You said, "the simple fact that the murderous consequences of bin Laden have oppressed and killed particular human beings on behalf of whom we may not have the right to posit a Jesus washing their oppressor's feet." I just can't agree with you here. Your assumption seems to be that Jesus would not wash the feet of anyone who has oppressed or killed particular human beings. Is that correct? If so, Jesus would not wash the feet of any soldier in the American military who has killed another human. Would you go that far? If not, why not? If your basis for Jesus not washing bin Laden's feet is that he has oppressed and murdered other humans, how is that different than those who have killed others in war or are a part of a system that oppresses other people?

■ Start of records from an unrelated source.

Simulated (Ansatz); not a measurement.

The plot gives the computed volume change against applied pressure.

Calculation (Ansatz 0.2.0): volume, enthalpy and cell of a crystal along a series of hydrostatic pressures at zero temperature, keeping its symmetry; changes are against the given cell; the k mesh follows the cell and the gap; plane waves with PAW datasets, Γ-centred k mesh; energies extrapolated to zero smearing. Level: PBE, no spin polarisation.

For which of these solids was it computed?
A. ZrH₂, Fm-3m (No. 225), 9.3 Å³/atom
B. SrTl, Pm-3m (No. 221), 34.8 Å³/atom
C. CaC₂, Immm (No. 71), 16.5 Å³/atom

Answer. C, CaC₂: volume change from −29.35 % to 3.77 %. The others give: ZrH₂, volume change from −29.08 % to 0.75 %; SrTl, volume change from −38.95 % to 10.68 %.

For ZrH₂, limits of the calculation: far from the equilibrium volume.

I definitely believe there is a fundamental "same-ness" in the cross and in foot-washing. Is your contention that Jesus would die for someone whose feet he would not wash? It seems contradictory to me to say that Jesus would die for someone but not serve them. Why not? The cross and foot-washing, in my mind, serve as paradigms for the way Christians should act in the world: always adopting a posture of humility, servanthood, and self-sacrifice. You have argued that I have "sentimentalized" the phrase "love your enemies" by suggesting Jesus would wash the feet of a murderer. I see just the opposite happening. On an abstract level you are willing to say Jesus would die for bin Laden, but yet, on a concrete level you are not willing to allow Jesus to wash his feet. To me, Jesus' feet-washing is what the cross looks like in every day life.
What difference would it make if they were dead? I get your point here, but I don't think it takes away from the truth of the painting. Even if they were dead, the painting is representing them as alive. It is a representation of what Jesus would be willing to do to a sick murderer. It is not an eschatological painting of Jesus washing their feet in the kingdom of God. It is not a statement about what will happen to these men and women on the day of judgment. It is a statement about the one who knew "that the Father had given all things into his hands," and yet was willing to get on his knees to wash the feet of 12 sinners, one of whom would betray Jesus himself. It is a statement about the willingness of Jesus to serve any person, regardless of the sinfulness of their life. Jesus does not condition his serving other people by whether or not they are repentant. Surely Jesus would hope for the conversion and repentance of both men from having perpetrated mass violence, but he does not wash their feet solely for that purpose. He washes people's feet because that is what it looks like for one human to love another human, and to recognize that even the most despicable murderer is created in the image of God.
How is it that you draw such a fine distinction between the two? How can you assume that bin Laden is a hopeless case, while Bush is not? How can you assume one is callous, while the other might possibly change? God has hardened bin Laden's heart, but not Bush's? Surely God will judge them both and surely God knows their hearts, but how can you? To designate some as lost causes and others as reachable seems to me like you are playing God. There is no way you can know. All you can do is hope that the power of God is strong enough to overcome the hardness of any heart.
How do we deal with evil posthumously? We leave the judgment of the living and the dead to God. It is not ours to decide. God will judge rightly and I believe we can trust him in that. But until Christ returns, we must go on loving others, even murderers, with the love shown by Jesus, manifested in the entirety of his life, including the cross and the washing of his disciples feet.
Again, I have to emphasize, the poster is not a picture of God's judgment. It sounds like you want the picture to represent the entirety of who God was, and is, and is to come. It cannot do that and it does not try to do that. It is a picture of what God looked like when incarnated as the man Jesus. It is a picture of what Jesus' love looked like in action. It is a picture of what that same love would look like today. It is not a picture of the day of judgment. It does not give the whole story. It can't. It is one picture. It can't say everything.